Startup and video game law, from a Canadian and U.S. perspective


Does your Game need a ‘Fan-Content Policy?’

For most businesses, infringement of copyright is going to result in lost profits. But what about businesses where infringement of their IP could lead to more engagement and sales?

The video game industry has this issue. Developers and publishers want to benefit from the free marketing that comes with their users creating and sharing content of their Game, but they don’t necessarily want to permit users to do whatever they want with their intellectual property.
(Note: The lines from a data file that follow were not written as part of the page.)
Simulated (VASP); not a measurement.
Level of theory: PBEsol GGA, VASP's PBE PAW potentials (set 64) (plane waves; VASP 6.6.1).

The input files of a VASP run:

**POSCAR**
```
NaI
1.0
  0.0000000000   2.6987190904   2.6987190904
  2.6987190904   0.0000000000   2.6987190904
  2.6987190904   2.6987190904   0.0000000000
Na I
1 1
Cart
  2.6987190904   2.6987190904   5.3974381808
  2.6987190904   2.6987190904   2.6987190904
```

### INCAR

Meanwhile, streamers, video producers, let’s players, modders and other forms of video game content creators are having an increasingly difficult time navigating the complexities of copyright law in understanding what they are and are not allowed to do with Game developers IP when making their own content.

The Copyright Acts in both the US and Canada have not been updated to address this issue, thus creating a legal grey zone that results in game creators themselves having to address how users can use their IP in their own content policies.

What is a Fan-Content Policy?

We are seeing the growing use of Game companies implementing ‘Fan-Content Policies’ alongside their more standardized Terms of Service and Privacy Policy documentation. Fan-Content Policy terms could be a whole separate document or be implemented into the more standardized terms to form part of those larger policies.

Seemingly more Game companies are opting to have separate Fan-Content Policies so they can be displayed clearly and concisely to players. Common everyday language is also best to use in Content Policies to convey the information contained in a simple and easy to understand way with limited legalese.

Ultimately, Fan-Content Policies seek to address this legal grey area as best one can outside the context of statutory copyright protections, often detailing how a user can use the Game’s IP to create their own content, and the other rules and requirements surrounding its use.

Common Terms in Fan-Content Policies

Some terms that are often included in Fan-Content Policies include:

  • General Rules: what you can and cannot do with the Game and its IP while creating your own content.
  • Authorized Uses: detailing what uses are permitted or excluded. Like the General Rules, but this language is often much more legal and akin to a license grant. Often Commercial Uses are not accepted (but monetization via advertisements so long as videos follow the policy may be carved out and approved).
  • Mods: whether modifications to the Game are permitted, and if so, how they are permitted and under what contexts (for example, overwhelmingly often they state Mods can never be commercialized or sold).
  • Other Agreements: how the Fan-Content Policy works in tandem with other agreements the user is bound to, such as Terms of Service, Privacy Policies and End-User License Agreements.
  • Company Property: how the User can use Company property outside just the Game, such as trademark or tradenames.
  • Credit: how a User must credit the Game, Developer and/or Publisher in the making of their Game content
  • Jurisdiction: what country’s laws govern the policy. Could be the jurisdiction of the user or another specified country.
  • DMCA Takedowns: how the policy addresses takedowns on third-party platforms via DMCA.
  • Enforcement of Rights: arguably the most influential provision, that states that despite the rules and regulations of the policy, the IP holders ultimately reserve the right to take legal action for misuse of IP as determined by the IP owner in its absolute discretion.

At the End of the Day, Enforcement of Rights Still Remains

In a way, the Enforcement of Rights provision could be the only provision of significant weight in the whole policy, as it signifies and clarifies that these Fan-Content Policies essentially operate in a copyright law legal vacuum and the decision to either withdraw or enforce certain rights as it relates to the intellectual property will always remain with the IP owner. Despite the rules and permission detailed within the policy, the IP owner still has all the power in the relationship regardless of whether content creators were following the rules of the policy or not.

Whatever proposed licensed granted by any policy as it relates to the use of the Game is always going to be (and should be) non-exclusive and revokable by the developer/publisher at any time. Selective enforcement of intellectual property can occur at any time, as is permitted by relevant copyright statutory provisions.

In summary, Fan-Content Policies seek to inform users on how they are permitted to use the Game and surrounding intellectual property for their own content creation. A well-drafted Content Policy seeks to foster a symbiotic relationship between game creators and content creators to create a healthy and more transparent community relationship.

However, developers and content creators alike should still remember that the rights owner still has ultimate power to revoke any permissions granted in a Content Policy unless otherwise stated.